I was fascinated by an article in Science Magazine on a huge NASA event that sought to massively reduce the cost of a conference by making it virtual – only to find that engagement had dropped off a cliff.
In looking at the methodology used I could see why they tried to preserve the format while massively changing the interactions mechanisms. This would be like a car builder trying to preserve the elements of a car when building a boat or plane. It would tend to end badly. When you make any dramatic change like this you have to go back to the goals of the exercise and then start from scratch with the new tools.

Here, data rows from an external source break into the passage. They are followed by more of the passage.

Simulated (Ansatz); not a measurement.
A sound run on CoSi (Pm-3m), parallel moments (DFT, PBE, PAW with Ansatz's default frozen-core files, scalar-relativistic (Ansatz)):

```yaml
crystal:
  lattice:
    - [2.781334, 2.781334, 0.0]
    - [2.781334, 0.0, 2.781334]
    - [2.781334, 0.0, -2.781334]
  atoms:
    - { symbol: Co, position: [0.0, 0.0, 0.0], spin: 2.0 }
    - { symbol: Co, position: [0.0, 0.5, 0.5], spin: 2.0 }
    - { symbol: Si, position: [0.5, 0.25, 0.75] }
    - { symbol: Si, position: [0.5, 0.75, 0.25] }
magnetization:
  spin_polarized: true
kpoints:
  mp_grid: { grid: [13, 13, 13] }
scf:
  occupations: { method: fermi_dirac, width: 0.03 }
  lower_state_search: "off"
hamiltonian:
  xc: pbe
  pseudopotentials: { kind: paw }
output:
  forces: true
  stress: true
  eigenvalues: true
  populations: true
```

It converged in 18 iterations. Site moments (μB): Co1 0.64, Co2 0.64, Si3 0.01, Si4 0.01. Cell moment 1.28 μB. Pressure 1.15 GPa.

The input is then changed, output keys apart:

Now the reason folks try to preserve the old with the new is because this is what they know and folks don’t like change. The reason they fail is because the real goals are then superseded by a far less important one having to do with limiting that change.
I’ve participated in a massive number of virtual events over the years most of which fall well short of their goals, but this is largely because of this unintended goal swap. Let me explain.
Comdex Example
Because events tend to be done year after year it is easy to focus on the mechanics of the event and forget why you are having it in the first place. Comdex, a massively successful event, failed because the organizers decided they wanted to expand it to consumer electronics and focus on attendance, rather than keeping focused on its primary purpose, which was to hook up professional IT buyers with professional IT sellers.
Two things killed the show. Folks found other ways to engage outside of the event that were more effective. And the massive expansion into other markets made the event too crowded and ineffective for its primary audience. Finally it came too late in the year for consumer electronics so the audience they gained never made up for the one that was lost.
They tried to virtualize Comdex and that failed, too, largely because, as noted above, they tried to preserve how Comdex was done with a virtual show. I was, for a time, on Comdex’s advisory panel and got to see these mistakes real time.
Virtual vs. In Person
There are advantages to both formats. In person is a richer experience because you are physically there and it may (note the word “may”) be easier to form personal relationships and interact dynamically.
However, being at an event in person requires uncomfortable travel, isn’t very time efficient (you have to physically move between events and meetings), and you are often not at your best due to jet lag or travel difficulties. Real events have to occur at locations and times that are the least inconvenient to most of the attendees so you often have the same event at different times in different locations.
Virtual events don’t require the travel but they are easy to ignore and have proven more difficult to create engagement. However, people engage virtually all the time on social media, in forums, and through email. In fact, sometimes asynchronous communication is more productive than synchronous because it gives people more of a chance to think and it allows folks in vastly different time zones to engage when they are normally awake.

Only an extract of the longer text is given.